-As an argument for atheism, Russell’s teapot* can only be addressed to someone with no religious experience or theistic argument, and who is presumptively justified in this. But if you get to assume that, who needs an argument?
-Even if we assume a person with no religious experience or theistic argument, is the teapot supposed to prove that they have done their due diligence or that they are justified in their predicament? Are we really supposed to think that, having discovered we have no religious feeling or natural theology, that we can write off the search for it in the same way we can write off the teapot?
–Dan Barker: God is incoherent, since he is supposed to be both perfectly merciful and perfectly just, but perfect justice consists in giving exactly what one deserves and mercy consists in giving them less than they deserve.

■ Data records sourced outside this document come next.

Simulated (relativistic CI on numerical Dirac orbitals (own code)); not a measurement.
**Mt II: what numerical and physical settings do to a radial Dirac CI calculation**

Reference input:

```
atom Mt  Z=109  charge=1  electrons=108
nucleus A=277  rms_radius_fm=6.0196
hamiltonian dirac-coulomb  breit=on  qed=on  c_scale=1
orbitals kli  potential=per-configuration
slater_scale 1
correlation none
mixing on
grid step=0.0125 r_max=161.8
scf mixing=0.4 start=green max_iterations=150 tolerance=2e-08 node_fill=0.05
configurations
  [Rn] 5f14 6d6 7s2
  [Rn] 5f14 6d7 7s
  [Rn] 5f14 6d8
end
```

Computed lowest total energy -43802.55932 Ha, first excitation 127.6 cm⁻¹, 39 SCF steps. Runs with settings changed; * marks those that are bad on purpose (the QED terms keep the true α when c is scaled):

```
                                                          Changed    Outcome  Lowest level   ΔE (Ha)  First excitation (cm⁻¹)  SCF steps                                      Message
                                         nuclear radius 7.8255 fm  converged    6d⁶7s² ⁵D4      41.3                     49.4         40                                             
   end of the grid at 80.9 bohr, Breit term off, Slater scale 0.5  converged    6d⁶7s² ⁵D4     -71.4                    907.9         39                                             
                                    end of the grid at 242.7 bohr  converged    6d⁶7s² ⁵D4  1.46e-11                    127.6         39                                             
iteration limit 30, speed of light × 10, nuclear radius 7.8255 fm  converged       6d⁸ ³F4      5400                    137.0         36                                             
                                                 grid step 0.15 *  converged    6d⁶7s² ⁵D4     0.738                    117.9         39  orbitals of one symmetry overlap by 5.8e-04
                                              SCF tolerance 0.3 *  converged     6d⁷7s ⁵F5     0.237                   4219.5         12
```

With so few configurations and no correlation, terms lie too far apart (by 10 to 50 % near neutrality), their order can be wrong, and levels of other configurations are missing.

Response: Nothing responsible for evils is a virtue, and so mercy could not consist in giving less evil than justice doles out. It follows that mercy must consist in giving goods even beyond justice, i.e. giving rise to both the good of justice and something more. The paradigm case for this is the death of Christ, fulfilling the divine decree that all men must die while making the death of one man something in virtue of which death could assimilate one to divine life. The act of creation does this as well, for to establish the existence of all that is due to something (justice) is itself an act that is not due to the thing so established (mercy).
-A: Just look at this map. Clearly, the religion you accept is determined most of all by where you were born.
B: Just look at this map. Clearly accepting atheism is determine most of all by where you were born. Look at all those atheist concentrations in China, Vietnam, and the Nordic countries.
A: Exactly. But atheism doesn’t claim to be a revealed religion where God is supposed to choose who believes in him.
B: But revelation is not opposed to national religion – you’ve heard of the Jews, right? The Puritan City on the Hill?
A: But why invoke divine transmission when a human one will do?
B: Now we’re back at the Reformation and Monophysite controversies. If the priest forgives sins, who needs God; and if God forgives sins, who needs a priest? If Christ the man sufficed to redeem sinners, why make him God; if God sufficed, why the Incarnation? All the great monotheisms involve the claim that God’s work is broadly sacramental: the Jews place God in a nation or temple; the Christians place him in a man and sacrament; Islam places him in a book. You want him to be in a culture as opposed to being just divine. There is a degree of truth in this so far as you think that culture as such is not divine, but no one thinks God works apart from some concrete, experiential medium like a nation, man, preacher, or book.
*The teapot objection need not be taken like this, but it often is. See Dan Dennett here.